As has been the case in recent months, safety was a big topic of discussion at the annual owners meetings.
Adding to the changes covered in my article a few months ago "NFL rule changes", The NFL has voted to approve several new rules.
The trade deadline has been moved back from week 6 during the season to week 8, and many insiders believe that the trade deadline may be moved as far back as week 10 at next year's meetings.
Teams are now allowed to take one player from the injured reserve list and place them on the active roster after week eight. The player must be a part of the 53 man roster after the final pre-season cuts. This rule could make an immediate impact if Baltimore Ravens linebacker Terrell Suggs can make a late season recovery from a torn achilles tendon. Under the old rules, any player placed on injured reserve was automatically out for the season.
The league approved the Buffalo Bills playing one home game each season in Toronto from 2013-17. There is also an expansion of the London series still on the table.
The one rule change that has inexplicably caused the most uproar however, is a new mandate that all players must wear knee and thigh pads. Something many casual fans never realized was an issue.
Thigh and Knee pads were mandatory equipment at every level except the NFL for years. The NFLPA started complaining that "Any change in working conditions is a collectively bargained issue, while the NFL is focused on one element of health and safety today, the NFLPA believes that health and safety requires a comprehensive approach and commitment."
The NFLPA is hiding behind making safety a "comprehensive issue", which basically means they don't want the NFL making changes for player safety unless they can take advantage of the bargaining process to get something they want out of the NFL in regards to player health off the football field. Their heart is in the right place, but complaining about a small safety rule makes the NFLPA come off as petty.
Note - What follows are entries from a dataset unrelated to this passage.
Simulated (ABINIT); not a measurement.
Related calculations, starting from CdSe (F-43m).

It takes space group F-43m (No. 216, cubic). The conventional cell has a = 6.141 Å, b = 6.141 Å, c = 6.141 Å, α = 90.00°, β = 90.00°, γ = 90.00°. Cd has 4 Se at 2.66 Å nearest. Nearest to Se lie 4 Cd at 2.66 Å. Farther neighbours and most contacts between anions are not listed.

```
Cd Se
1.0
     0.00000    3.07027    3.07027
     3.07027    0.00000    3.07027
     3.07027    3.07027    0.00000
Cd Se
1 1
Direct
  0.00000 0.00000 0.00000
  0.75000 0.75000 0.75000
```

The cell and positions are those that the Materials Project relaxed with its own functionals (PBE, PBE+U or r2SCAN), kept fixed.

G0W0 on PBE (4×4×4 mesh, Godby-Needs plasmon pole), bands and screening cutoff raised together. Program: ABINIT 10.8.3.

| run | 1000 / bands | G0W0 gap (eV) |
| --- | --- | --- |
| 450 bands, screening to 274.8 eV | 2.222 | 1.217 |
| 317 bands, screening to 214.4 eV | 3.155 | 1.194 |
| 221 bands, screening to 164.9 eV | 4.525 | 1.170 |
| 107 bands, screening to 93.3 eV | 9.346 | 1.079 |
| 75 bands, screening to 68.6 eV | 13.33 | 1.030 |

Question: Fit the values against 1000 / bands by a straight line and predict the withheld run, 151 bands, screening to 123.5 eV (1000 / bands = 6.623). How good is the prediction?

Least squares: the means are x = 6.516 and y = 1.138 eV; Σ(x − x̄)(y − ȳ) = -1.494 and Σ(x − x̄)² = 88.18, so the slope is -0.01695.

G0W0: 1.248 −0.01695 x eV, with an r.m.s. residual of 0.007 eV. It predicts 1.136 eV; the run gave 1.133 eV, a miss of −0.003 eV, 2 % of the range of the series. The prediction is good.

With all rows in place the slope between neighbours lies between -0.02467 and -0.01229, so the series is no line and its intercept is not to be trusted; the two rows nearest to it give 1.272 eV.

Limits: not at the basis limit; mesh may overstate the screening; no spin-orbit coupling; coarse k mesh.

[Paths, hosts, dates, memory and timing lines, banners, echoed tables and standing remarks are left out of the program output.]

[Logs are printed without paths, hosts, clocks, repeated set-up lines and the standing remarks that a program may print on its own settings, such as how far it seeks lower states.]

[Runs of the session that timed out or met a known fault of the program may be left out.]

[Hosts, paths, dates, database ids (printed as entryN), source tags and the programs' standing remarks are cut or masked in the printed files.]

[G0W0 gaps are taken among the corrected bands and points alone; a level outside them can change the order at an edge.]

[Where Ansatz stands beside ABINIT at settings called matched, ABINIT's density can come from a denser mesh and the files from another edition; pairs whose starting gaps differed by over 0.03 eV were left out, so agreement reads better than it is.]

Asked about the new pad rule, Commissioner Roger Goodell said "We have raised the issue of mandatory pads for at least three years now, I believe the technology has improved, the pads are far better than a decade ago, they allow better performance and are more protective. Every other level of football uses the pads." He also stated that a Nike executive told him that NBA players wear more padding from the waist down than NFL players do.
The most ridiculous reaction though has come from the players themselves. For most players, the backlash is purely on a cosmetic level. Former all-pro safety Troy Vincent, now an NFL vice president, echoed that sentiment: "It's psychological. Less pads you are faster, skinnier, that's just the way I was introduced to the (pro) game," he said. "It's a culture shift. They will adjust."
Chargers cornerback Quentin Jammer didn't agree with Vincent's assessment. "It's dumb," Jammer, an 11-year veteran, said. "Ridiculous to me. I don't think anybody should be required to wear (them). I don't get hit, so I don't need to worry about pads. Offensive players should wear them because we hit them, but I don't think it should be mandatory." Jammer went on to say "There'll probably be a lot of fines in 2013, a lot of guys won't wear them."
The new padding rules won't go into effect until 2013 so that Nike can put in the research to make the padding as streamlined and unnoticeable as possible.